Finance and accounting hounds would have loved this meeting
If you're a nerd for numbers, then you belonged at the Lebanon County Courthouse on Wednesday afternoon.
There, the county commissioners listened to seven men dissect just about every number they could to put the county’s crumbling pension plan back on solid footing, thanks to an upcoming windfall.
It was accountants, consultants, advisers and just general money men laying it all out on the table, explaining where the county needs to go to fix the pension fund.
In fact, it’s easier just to call the group “The Money Men” from here on in. In the group:
• Jay Wenger, from Susquehanna Group Advisors Inc. in Harrisburg, who has been advising the county on certain aspects of the sale of Cedar Haven Nursing Home.
• Brian Bradley, of RBC Capital Markets, who currently is not under contract with the county but is a specialist in municipal bond buying.
• Mark Zettlemoyer of Lancaster-based accounting firm Reinsel Kuntz Lesher LLC.
• Hank Stiehl of the Hay Group Inc., who works on the county’s pension plan.
The windfall is from the $25.5 million sale of Cedar Haven Nursing Home, which has been under county control and operation since its opening. But with rising health care and operating costs, the county sold the nursing home in June to Complete HealthCare Resources-Eastern Inc. of Dresher.
The deal is expected to close Sept. 30. When it does, the county has a stack of bills that could have many future destinations, and the commissioners want to make sure they’re being used correctly. Hence, The Money Men.
The county has made it clear that a heavy portion of the $25.5 million will fix the county’s ailing pension fund. The fund sits at about $112 million right now and is only about 72 percent funded.
Healthy pension funds are at about 80 percent or more, according to The Money Men. The county has said that’s where it wants to be.
To get there, it needs to make the annual payment of about $4.6 million that was missed this year, and then make up for more than 10 years of annual under or ignored funding.
That will take an additional payment of about $13 million, The Money Men said. That’s $17.6 million total, or just over 68 percent of the entire sale price.
That will get the county to its stated goal of between 80 to 85 percent funded.

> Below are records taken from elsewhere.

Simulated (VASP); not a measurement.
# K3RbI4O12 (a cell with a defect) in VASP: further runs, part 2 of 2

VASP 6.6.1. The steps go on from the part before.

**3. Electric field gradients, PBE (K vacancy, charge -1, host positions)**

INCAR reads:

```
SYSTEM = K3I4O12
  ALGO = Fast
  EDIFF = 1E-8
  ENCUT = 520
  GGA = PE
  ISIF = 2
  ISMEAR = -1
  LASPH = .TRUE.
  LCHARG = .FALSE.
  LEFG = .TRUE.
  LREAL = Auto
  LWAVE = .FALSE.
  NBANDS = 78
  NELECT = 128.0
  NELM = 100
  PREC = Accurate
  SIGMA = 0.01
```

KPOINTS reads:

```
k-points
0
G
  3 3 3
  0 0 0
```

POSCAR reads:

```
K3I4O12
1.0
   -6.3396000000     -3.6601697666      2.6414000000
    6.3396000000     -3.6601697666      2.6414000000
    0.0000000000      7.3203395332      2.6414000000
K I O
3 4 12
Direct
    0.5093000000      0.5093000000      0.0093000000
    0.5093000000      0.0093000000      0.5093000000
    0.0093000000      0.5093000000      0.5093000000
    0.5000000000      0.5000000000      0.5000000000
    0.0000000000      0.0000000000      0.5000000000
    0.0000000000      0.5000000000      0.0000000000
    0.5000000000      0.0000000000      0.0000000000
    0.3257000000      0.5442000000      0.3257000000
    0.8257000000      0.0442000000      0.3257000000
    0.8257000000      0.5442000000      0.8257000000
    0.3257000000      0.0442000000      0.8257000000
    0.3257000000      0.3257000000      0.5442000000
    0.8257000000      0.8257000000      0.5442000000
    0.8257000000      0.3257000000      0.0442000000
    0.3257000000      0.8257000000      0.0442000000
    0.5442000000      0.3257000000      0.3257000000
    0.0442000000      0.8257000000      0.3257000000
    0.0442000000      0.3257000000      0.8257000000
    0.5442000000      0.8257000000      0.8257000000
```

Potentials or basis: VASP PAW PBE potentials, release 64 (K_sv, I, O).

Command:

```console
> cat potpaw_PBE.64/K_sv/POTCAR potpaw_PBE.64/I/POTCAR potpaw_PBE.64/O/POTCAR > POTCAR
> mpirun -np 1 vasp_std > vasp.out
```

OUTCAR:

The goal of this is to fix the pension issue and increase Lebanon County’s municipal bond rating. In March, Standard & Poor’s Rating Services downgraded the county’s long-term rating and the underlying rating three notches, from an A-minus to a triple B-minus.
Each downgrade results in higher interest rates should the county need to float a new bond and higher rates for bond insurance. Over the term of the bonds, the increases could cost millions of dollars. In the downgrade report, the rating agency specifically cited the underfunded pension fund and the stranglehold the costly Cedar Haven operation held on the county.
By selling Cedar Haven, the county eliminated the current and future costs the facility carried with it and can fix the pension issues with this one-time infusion of cash.
Chief Clerk/County Administrator Jamie Wolgemuth had said he would be on the phone with Standard & Poor’s the day the deal closed to get consideration for a better rating, but The Monday Men advised against it. Wenger said while the sale alleviates a number of pertinent issues, the county still would be missing one thing — a plan. The Money Men said wait until the end of the year to contact Standard & Poor’s so the county can show an approved budget.
“They’re going to want to see that this isn’t going to happen again,” Wenger said. “You need to show them a map with some degree of certainty.”
An upgrade of the rating isn’t a slam-dunk just because many of the problems have been taken care of, Bradley said.
“What I’ve found is that ratings agencies are quick to downgrade but not quick to reinstate,” he said. “You want to show them as much as you can.”
The Money Men have spoken, and the Lebanon County Board of Commissioners has listened. Now to digest it and to make a responsible plan for one of the biggest decisions this group of commissioners will make in their time in office.